This invention relates to a fluid extracting and replenishing device having the ability to extract harmful contaminates and introduce a replenishing fluid into a motor pump, or cylinder with a limited exposure of the contaminates to the atmosphere.

Prior to the development of the subject invention the filling and extraction of fluids in laboratory applications was done by using some gravity assisted methods. It usually required that the handler be exposed to harmful contaminates and resulted in some spillage and creation of additional contaminates involved in the clean up. For example, in extracting used oil from a standard laboratory vacuum pump, a drain screw is normally removed and an open container is placed underneath to catch the waste oil. In this application the likelihood of spillage is increased when the screw is removed and harmful off-gases of the contaminated oil are allowed to escape into the atmosphere. In the instant invention the environmentally safe fluid extractor is a mobile energy efficient means of extracting or filling hazardous fluids. It combines the effectiveness of a vacuum to extract fluids with the ease of a compressor to refill a container using a single diaphragm or bellows pump with an intricate piping arrangement allowing the pump to complete both tasks.

SUMMARY OF THE INVENTION

This invention relates to a fluid extraction device for removing or replenishing fluids from industrial machinery, containers, marine or ordinary automotive engines. The environmentally safe fluid extractor is characterized by a closed system which may be either evacuated or pressurized to extract or replenish fluid containers. It is a mobile, self contained unit which requires minimal amounts of energy to perform either task.

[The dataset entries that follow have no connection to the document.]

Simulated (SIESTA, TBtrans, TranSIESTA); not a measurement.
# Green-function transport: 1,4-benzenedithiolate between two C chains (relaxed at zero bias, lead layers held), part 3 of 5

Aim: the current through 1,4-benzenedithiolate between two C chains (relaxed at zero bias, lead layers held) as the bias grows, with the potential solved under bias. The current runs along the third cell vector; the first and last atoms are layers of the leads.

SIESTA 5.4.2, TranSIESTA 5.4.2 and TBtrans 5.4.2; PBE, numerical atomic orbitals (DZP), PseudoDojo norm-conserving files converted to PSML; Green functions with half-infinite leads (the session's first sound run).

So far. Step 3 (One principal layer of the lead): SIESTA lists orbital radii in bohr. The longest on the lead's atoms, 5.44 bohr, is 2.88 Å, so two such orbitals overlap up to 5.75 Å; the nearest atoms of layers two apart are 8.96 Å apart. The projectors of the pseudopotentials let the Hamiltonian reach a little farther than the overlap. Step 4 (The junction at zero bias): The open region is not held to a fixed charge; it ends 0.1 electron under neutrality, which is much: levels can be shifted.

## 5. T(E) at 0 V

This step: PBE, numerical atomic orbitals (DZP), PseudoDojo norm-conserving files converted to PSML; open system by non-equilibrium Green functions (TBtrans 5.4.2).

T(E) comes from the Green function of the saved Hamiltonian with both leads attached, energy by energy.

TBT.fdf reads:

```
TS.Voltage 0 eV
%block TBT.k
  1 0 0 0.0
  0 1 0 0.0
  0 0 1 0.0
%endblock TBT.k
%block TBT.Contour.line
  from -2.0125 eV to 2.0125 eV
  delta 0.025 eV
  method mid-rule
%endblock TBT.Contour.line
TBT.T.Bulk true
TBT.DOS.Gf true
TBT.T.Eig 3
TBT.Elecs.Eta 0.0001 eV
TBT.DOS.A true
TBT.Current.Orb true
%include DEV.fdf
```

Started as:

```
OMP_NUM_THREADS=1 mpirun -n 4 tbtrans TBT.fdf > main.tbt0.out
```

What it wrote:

It allows for the complete extraction and replenishment of fluids in an environmentally safe manner by a significant reduction in the amount of spillage allowed and the contact of harmful off-gasses with the atmosphere.

The invention uses a closed system including a container forming a vacuum or pressure chamber, piping is connected to a pump which includes an intricate valve system by which the chamber is evacuated or pressurized. A fluid flow tube directs the fluid into or out of the chamber without interference with the vacuum or pressure systems. At least one filter is connected to the vacuum exhaust system to remove any harmful gasses or particulate matter in the exhaust gasses. Operation of the fluid extractor is simple and confines the waste fluid within the closed system until an environmentally safe disposal of the substance is possible. The gas is introduced in the manifold and pumped into the sample container. In addition, quick sampling can be accomplished using the device and a handheld cylinder. The cylinder is evacuated using the extractor. The cylinder is connected to the container and the sample is retrieved using the vacuum-like conditions of the cylinder to draw the fluid into the cylinder. The cylinder is then reconnected to the device and the sample is removed by pressurization of the cylinder. If necessary, an inert gas may be used to cover the sample in the sampling cylinder.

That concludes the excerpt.